The Board of Trustees, who will make the decision regarding the future of Emerson’s Colonial Theatre, met last Wednesday to discuss options for the building.
In an email to the Emerson community, President M. Lee Pelton wrote that the trustees met to consider preserving the history of the Colonial, while also addressing necessary renovations and meeting the college’s student dining and social space needs—all while keeping the costs as low as possible.
Among the options is transforming it into a student center and dining facility, with a black box theater.
Pelton wrote that no decisions on the fate of the Colonial were made at the meeting, but the board formed an ad hoc task force to continue reviewing options for the theater. He wrote that a decision is expected to be made by March 2016.
“It is clear that the development of the College’s footprint and identity in Boston and the future of the Colonial are interdependent,” Pelton wrote.
Pelton was unavailable for comment.
Last week, Emerson’s Faculty Assembly sent a resolution to Pelton detailing their concerns with the future of the theater. Chair Robert Colby said the resolution passed 84-12, with 8 abstentions.
The resolution prompted discussion of three main points: the college’s responsibility to the history of the theater, the appropriateness of a dining hall in the space, and the lack of faculty input in the planning process so far.

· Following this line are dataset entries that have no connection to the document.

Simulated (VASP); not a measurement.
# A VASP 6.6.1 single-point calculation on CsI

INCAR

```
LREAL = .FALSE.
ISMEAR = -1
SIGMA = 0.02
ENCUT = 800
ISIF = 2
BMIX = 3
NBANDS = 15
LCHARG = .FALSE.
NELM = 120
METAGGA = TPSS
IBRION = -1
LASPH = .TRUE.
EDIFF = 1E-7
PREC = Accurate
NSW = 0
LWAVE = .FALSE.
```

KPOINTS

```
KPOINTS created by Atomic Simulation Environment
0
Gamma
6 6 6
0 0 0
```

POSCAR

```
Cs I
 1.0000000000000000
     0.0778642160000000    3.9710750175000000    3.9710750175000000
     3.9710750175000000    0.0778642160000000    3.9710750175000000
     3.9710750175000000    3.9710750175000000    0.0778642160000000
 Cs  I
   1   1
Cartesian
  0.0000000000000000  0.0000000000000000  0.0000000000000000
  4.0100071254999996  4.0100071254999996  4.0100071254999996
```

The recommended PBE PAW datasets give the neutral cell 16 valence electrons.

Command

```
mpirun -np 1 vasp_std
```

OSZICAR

“We, therefore, call on the administration of Emerson College and its Board of Trustees to pursue alternative plans for a dining hall and the restoration or reconstruction of the Colonial Theater in concert with faculty and other stakeholders,” the resolution reads.
In response to the resolution, Pelton extended an invitation to the Faculty Assembly to send representatives to the Board of Trustees meeting.
Colby, Chair of Performing Arts Melia Bensussen, Head of Theatre Studies Maureen Shea, Head of Acting Sarah Hickler, and General Manager for Emerson Stage David Colfer attended the meeting.
Colby said that they talked to the board for about an hour about the issues addressed in the resolution, and that members assured them that the state of the Colonial was still an open question.
“Frankly, before we started, we weren’t sure if the decision had already been made,” Colby said.
Colby said that his main concern is the college consulting faculty on decisions that would affect curriculum—like the modification of a major performing arts space on campus.
“It’s sort of a tradition in academia,” he said.
Colby said that he has heard student opinions, and that they will be valuable to the process as well.
“It would be good to have conversations with students along the way,” Colby said.
Colby said that he and his other assembly members understand that a change in the way the theater runs may be the option that makes the most sense, but he said he would prefer it stay true to performing arts despite the challenges.
The next formal Board of Trustees meeting isn’t until early next semester, but Colby said that he expects to be contacted to be a part of conversations with the ad hoc task force.
“We’ll probably keep an eye on that,” Colby said, “and politely ask for updates as things go along.”